How to make Poori and Palya(aloo sabsi)(Karnataka style)
Preparation time : 15 mins
Cooking time : 20 mins
- 1 cup wheat flour
- 1/2 teaspoon of salt
- 1/4 cup of maida / corn flour
- 1/2 cup of water
- 2 1/2 cup of oil for frying
- 4 – 5 medium sized boiled aloo.
- One large sized onion
- 3 – 4 green chilly
- 1 1/2 tablespoon oil
- 1/2 teaspoon mustard seeds
- 1/2 teaspoon cumin seeds
- 1/2 teaspoon chana dal
- 1/4 teaspoon grated ginger
- 1/4 teaspoon turmeric powder
- 1 pinch hing
- 1 table spoon lemon syrup
- 1 strand of curry leaves
Method of cooking:Poori
- Take a bowl, add wheat flour, salt, corn flour and mix it well.
- Add water to it and mix it well to form a non-sticky dough. You can add one tablespoon of oil at the end of dough making process if you find it too sticky and keep it aside for 10 – 15 min.
- Take a pan, add oil to it and let the oil to heat.
- Take a poori presser or you can do it using a rolling pin usually used for making roti.
- Put it in the pan and deep fry it both the ways until the poori turns to light brown.
- Take the poori out and place it on a plate.
- Take pan, add 1 tablespoon oil to it and heat it for a min.
- Add mustard seeds, cumin seeds, hing and turmeric powder and wait until the seeds splutter.
- Add chana dal and fry it until it turns to light brown.

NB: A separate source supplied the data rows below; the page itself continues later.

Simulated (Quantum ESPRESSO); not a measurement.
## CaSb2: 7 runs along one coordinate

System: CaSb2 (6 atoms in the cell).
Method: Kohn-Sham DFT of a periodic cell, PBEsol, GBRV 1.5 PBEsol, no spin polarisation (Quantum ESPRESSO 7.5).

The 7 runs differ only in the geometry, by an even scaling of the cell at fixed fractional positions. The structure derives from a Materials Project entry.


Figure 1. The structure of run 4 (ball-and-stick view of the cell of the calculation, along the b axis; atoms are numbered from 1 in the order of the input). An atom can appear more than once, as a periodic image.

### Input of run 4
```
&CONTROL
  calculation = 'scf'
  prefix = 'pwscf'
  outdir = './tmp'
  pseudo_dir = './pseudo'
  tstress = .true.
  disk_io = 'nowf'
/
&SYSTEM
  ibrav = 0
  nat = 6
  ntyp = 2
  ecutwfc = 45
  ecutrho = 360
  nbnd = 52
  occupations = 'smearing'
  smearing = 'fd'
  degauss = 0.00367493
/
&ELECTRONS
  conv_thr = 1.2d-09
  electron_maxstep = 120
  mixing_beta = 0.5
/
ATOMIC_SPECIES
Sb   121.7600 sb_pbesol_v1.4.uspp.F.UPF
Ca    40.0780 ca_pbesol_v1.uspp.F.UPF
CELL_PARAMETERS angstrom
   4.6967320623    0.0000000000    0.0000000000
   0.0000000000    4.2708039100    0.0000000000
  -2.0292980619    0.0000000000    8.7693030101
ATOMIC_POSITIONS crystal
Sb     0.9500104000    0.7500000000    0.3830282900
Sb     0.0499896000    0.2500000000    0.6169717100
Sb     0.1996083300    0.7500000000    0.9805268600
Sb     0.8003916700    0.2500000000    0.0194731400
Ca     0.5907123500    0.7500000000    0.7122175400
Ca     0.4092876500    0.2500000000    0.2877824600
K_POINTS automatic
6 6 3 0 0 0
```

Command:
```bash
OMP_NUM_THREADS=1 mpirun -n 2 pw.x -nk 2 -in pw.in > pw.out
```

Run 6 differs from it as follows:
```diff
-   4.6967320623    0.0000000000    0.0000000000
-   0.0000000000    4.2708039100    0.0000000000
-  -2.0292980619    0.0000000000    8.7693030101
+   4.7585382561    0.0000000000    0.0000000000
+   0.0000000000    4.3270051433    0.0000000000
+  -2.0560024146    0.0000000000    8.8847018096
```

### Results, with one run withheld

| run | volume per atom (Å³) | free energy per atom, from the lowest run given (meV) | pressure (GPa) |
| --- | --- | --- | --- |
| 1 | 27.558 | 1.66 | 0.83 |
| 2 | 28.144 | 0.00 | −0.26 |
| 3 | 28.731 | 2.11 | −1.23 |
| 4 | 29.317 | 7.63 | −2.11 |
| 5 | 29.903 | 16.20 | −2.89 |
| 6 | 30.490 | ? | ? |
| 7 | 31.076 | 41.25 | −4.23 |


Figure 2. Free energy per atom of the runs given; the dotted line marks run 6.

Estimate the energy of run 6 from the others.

- Add green chilly, grated ginger and fry it.
- Add chopped onion and curry leaves.
- Once the onion is fried to a light golden color, add salt, 1/2 teaspoon of sugar and smashed boiled aloo after taking out the outer skin of the boiled aloo.
- mix it well and close the lid for 3 – 4 min.
- Add lemon syrup at the end and mix it well.